2007 GSA Denver Annual Meeting (28–31 October 2007)

Paper No. 17
Presentation Time: 1:30 PM-5:30 PM


BEDLE, Heather and VAN DER LEE, Suzan, Earth and Planetary Sciences, Northwestern University, 1850 Campus Dr, Evanston, IL 60208, heather@earth.northwestern.edu

Employing seismic tomography techniques and combining local with regional waveform data, we studied the S-velocity structure beneath the Mid-continent United States, specifically beneath the intracratonic Illinois basin by utilizing continental scale waveform data of seismic S and surface waves, enhanced by regional earthquakes located near the basin. Our 3D tomographic model, IL05, confirms the existence of a slow S-velocity structure in the uppermost mantle beneath the Illinois basin region. This anomalously slow region exists from the base of the crust to depths of ~90 km, and is slower than the North American cratonic average by about 200 m/s. This anomalous uppermost mantle beneath the Illinois basin is underlain by a faster lithosphere, typical of the surrounding craton, to depths of ~200 km. This low S-velocity anomaly is resolved and is not found beneath other major North American interior cratonic basin.
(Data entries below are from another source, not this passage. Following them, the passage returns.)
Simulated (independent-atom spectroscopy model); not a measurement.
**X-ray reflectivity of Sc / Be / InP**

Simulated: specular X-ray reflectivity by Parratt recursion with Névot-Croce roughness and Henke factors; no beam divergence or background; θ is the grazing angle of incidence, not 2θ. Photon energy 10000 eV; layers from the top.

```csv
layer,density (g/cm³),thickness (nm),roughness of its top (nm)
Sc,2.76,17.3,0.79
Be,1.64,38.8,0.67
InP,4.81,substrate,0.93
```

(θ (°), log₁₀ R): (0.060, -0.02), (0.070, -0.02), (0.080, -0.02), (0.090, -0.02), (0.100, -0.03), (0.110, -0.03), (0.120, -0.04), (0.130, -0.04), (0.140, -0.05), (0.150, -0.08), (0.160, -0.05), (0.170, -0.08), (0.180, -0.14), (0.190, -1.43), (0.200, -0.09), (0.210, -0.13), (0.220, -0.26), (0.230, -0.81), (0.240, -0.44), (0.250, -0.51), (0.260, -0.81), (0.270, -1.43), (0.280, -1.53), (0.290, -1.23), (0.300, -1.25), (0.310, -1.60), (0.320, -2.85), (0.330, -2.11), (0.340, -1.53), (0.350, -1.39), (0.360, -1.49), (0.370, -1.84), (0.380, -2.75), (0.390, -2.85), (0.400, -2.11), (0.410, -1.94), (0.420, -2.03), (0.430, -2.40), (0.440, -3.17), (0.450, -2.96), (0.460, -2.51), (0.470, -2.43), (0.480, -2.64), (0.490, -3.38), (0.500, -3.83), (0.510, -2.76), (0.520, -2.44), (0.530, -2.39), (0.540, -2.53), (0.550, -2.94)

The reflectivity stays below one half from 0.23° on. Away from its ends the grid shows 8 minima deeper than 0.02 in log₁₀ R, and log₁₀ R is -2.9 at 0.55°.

This seismically slow region cannot be explained through elevated mantle temperatures, and while we cannot rule out a potential deep-mantle plume, we do not deem the scenario likely in the context of geological, geochemical, and other geophysical studies of the region. Currently we believe that the anomaly is most straightforwardly explained by an unusual crust-mantle mixture, where either 1.) oceanic crust became incorporated in the mantle of an over-riding plate during a Proterozoic episode of flat-slab subduction, or 2.) a relatively cool mantle wedge is preserved with hydrous minerals. In either case a flat dip-angle is necessary to avoid slab dehydration and associated partial melting of the mantle, which would deplete the mantle and eventually result in a seismically fast lithosphere. A receiver function analysis could further differentiate between the mantle plume and flat-slab hypotheses.